Tuesday 18 October 2016

Festivals, Blessings and Tikka

The last two weeks have been a blur of festivals and blessings and so much tikka I’m afraid to report that my forehead is stained red. We went to Pokhara, we attended a wedding, we have visited friends, but it wasn’t all play I promise! We also squeezed in a training session for early years teachers at Rock Regency which was really well received.


Pokhara was hot, hot, hot. We arrived after a frightful journey that took over eight hours and many breakdowns to a huge thunderstorm. The following morning the town was scrubbed clean and the sun beat down on us as we explored the lake and the town. We later went to Begnas Lake, about half an hour away from the tourist strip of Pokhara. It is very very beautiful, a bit like a cross between places I have seen in England and Italy, but of course, very Nepalese with rice fields cutting own to the lake, and not fields of sheep like at home. We walked down to the lake and Janaki and I put our tired feet in it. Eagles swooped low over the water as we made our way slowly back up the hill. Just as we reached our homestay, suddenly the huge peaks of the Annapurna range appeared over the clouds, unbelievably big and white, like jagged teeth.

After driving back to Pokhara and doing some resources shopping and (very important) present buying for people back home, we returned to Tansen in the comfort of a little car in four hours flat.
The training was building on the early years work we had done with the teachers at Devwari school, but on a bigger scale and with more time for us to explain ourselves. Saran did an excellent job of translating, and when he had to pop out to the bank our wonderful friend Sama from Devwari kindly stepped in to help us!


So, we were feeling quite pleased and accomplished last Saturday, when suddenly Dhani and Janaki’s brother appear from the village – Hari had gone to meet a lady there, they had promptly become engaged, and the wedding was in two days. Thinking about the extravagant affairs I’ve been to in the UK, there’s no way they could have been pulled together in just two days, but Dhani and Janaki managed it, buying saris and clothes and jewels and makeup and scarves for the bride. Ever on the lookout for excuses to buy clothes, I happily went off and ordered myself some traditional clothes, careful not to choose any red. Only married ladies are supposed to wear red, and I didn’t want to be the Western girl making a big social faux pas at the wedding.

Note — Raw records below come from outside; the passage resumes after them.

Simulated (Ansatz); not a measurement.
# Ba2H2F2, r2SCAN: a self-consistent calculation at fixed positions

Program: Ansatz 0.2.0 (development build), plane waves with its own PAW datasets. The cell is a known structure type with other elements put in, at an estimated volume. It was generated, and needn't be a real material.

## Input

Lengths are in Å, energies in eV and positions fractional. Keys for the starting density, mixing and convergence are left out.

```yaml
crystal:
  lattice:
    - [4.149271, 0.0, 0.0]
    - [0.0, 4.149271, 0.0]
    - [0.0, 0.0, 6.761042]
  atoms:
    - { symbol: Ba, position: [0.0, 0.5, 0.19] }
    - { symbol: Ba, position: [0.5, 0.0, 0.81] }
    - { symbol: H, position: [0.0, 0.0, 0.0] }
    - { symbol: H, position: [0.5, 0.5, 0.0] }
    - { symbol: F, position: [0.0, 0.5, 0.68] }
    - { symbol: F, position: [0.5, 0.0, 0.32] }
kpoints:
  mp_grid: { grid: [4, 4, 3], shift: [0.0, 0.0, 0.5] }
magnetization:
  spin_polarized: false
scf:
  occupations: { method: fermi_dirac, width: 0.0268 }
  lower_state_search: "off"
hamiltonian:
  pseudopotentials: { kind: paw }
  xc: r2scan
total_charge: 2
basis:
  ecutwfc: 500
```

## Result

We ate a traditional Newari meal with Sagar’s family on Sunday night, and it was fascinated to see the men all lined up in age order eating from banana leaves, and I sat next to the youngest grandson, who spoke flawless English. We went downstairs and sat on the balcony while the men drank and smoked, discussing politics and how Nepal was 250 years behind the rest of the world, and how much they honoured their culture and traditions. Somebody produced an enormous tortoise that had once famously been mauled by a jungle leopard, Sagar set the floor on fire with some home brewed wine, and we decided it was time to go home.


Monday came, and we were late for the wedding while we waited anxiously for the groom’s suit to be finished at the tailors and sent over to us – only very slightly cutting it fine! The wedding was beautiful, the bride looked gorgeous, draped in yards of red fabric and adorned with thousands of sequins, beads, and gold jewellery. I didn’t follow much of the religious parts, but as far as I could see there was a lot of blessing going on, and praying together, and promising to look after each other. She was only a year older than me, and though here it is completely normal, I wondered how I would feel if my parents had chosen a husband for me. It made me laugh to see large groups of men sitting around chatting while the blessings were taking place, and if we had been in England I’m sure every one of them would have had a pint in his hand.


We spent the day after Desain at our friend Sama’s house with her lovely family. We were blessed and given fruit and fed, twice! We watched family videos on the tv and her young brother, the same age as my own, had performed an incredibly complicated dance to Justin Bieber at his school performance. George, if you’re reading this, I love you to pieces but it must be said your dancing skills are not quite so accomplished…




Thursday 6 October 2016

Some balloons, and a performance of The Very Hungry Caterpillar


As anyone who has ever heard me talk about teaching would know, I love the babies and the littles. So to my delight last Wednesday I got to spend the morning in the nursery at Debvari school, not so much teaching the children (as my Nepali is currently limited to ‘hello,’ ‘thank you,’ and ‘honeybee’) but playing with them. This was to hopefully give their teacher some ideas about teaching engaging lessons such as using cards to get the children talking, using construction cubes to identify colours and strengthen fine motor skills, teaching them a song, and pretending to be different animals. We finally unleashed all mayhem on the class when Saran whipped out some balloons. In all honesty we lost them at that point, so we let them run riot and trample us chasing balloons around the tiny classroom.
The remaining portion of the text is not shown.